Thursday, September 17, 2009

The Inconstant Gardner

Quite a while ago, I remember reading a book by John Le Carré called The Constant Gardener. At that time, it struck me that something was wrong about the title. It wasn't until a while had passed that I realised what had been bugging me.

The thing that was bugging me was the beatification of 'St Howard Gardner', a phenomenon which is truly catholic in its application over a wide range of school systems and abortive attempts at educational enhancement. In Gardner's book, Intelligence Reframed, he confesses his alarm at seeing the implementation of a mishmash of his own ideas. This, to my mind, was one of the pieces of evidence that Gardner never intended to be this far down the road to canonization.

That book, published in 2000, was yet another of his many revised standard versions of his one big idea — that of multiple intelligences. He began by deciding there were roughly three areas of intelligence, more or less corresponding to the ancient criteria of truth, beauty and goodness. Then he extended this to five, then seven, then eight and a half, and so on. The only thing that remained constant about his idea was the concept that there were several (an indeterminate number of) kinds of intelligences.

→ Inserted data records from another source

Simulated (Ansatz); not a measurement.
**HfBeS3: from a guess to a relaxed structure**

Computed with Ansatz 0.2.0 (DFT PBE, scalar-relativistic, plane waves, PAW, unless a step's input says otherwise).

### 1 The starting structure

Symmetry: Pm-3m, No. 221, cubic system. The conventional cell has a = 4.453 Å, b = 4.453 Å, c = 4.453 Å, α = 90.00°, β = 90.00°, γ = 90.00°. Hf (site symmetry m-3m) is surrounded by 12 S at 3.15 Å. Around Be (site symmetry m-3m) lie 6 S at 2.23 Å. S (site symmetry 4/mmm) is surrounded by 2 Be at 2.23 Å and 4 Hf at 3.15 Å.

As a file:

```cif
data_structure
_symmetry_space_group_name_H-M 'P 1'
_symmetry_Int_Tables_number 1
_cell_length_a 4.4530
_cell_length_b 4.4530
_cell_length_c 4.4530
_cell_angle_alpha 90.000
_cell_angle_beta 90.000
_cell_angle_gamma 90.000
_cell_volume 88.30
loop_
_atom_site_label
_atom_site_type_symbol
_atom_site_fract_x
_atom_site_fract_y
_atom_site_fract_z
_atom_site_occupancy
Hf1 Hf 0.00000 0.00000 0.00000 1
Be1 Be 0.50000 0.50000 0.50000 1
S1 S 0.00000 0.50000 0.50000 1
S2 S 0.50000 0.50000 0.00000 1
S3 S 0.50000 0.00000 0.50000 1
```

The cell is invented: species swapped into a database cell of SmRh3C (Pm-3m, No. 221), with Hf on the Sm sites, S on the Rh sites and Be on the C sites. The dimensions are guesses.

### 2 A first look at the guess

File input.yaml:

The empirical fact, as anyone can tell you, is that humanity is so varied and complex that there are an infinite number of expressions of intelligence, all of which fit one criterion: the thing done is considered by other humans to be an intelligent deed. It is so circularly defined that there is actually no meaningful standard for intelligence; Arthur Clarke, inventor of the geosynchronous satellite, was moved to say, "It has yet to be proven that intelligence has any survival value."

The only reason we continue to attempt to canonize the blessed Howard is that it is so much more convenient to categorize subjects and intelligences. The two things are related. We tend to say things like, "He's a genius at organic chemistry," and, "She's brilliant at thermal physics."

Such statements imply that the intelligence involved is highly specialised, and that perhaps the person referred to could be differently competent in some other area. But these areas themselves are artificial subdivisions of artificial divisions of knowledge. It is always amusing to get teachers, for example, to define their areas of knowledge — and then without pause, to goad them into explaining what is defined by these areas, and what they contain that is qualitatively different in terms of values and ideas related to humanity.

(For example, ask a teacher to define 'Chemistry' and then ask what Chemistry defines, and what it is about Chemistry that makes it different from any other subject in terms of values and the useful general skills. Most of them wouldn't be able to give you a definitive answer — that is, one which did not require further elaboration.)

When writing student references, the most useless thing is actually the students' grades in different subjects. These tell you nothing at all about the person as a human being. On the face of it, they should be able to tell you how industrious or intelligent the student is; actually, some reflection will tell you that they tell you nothing of the sort. Consider a person who gets a top grade for History: what does it tell you about this person, apart from the naked fact that this person was able to give answers on a specific day of a specific year that met a certain arbitrary standard?

This is why anyone who tries to sell you a multiple intelligences model should be slapped around a few times. All you need to do is ask him, "Would you consent to be evaluated in terms of this model?" Then you make him do a bunch of random meaningless things and ask him to evaluate himself by questionnaire. The result will have more in common with his self-image than with his actual level of performance when measured against the population at large.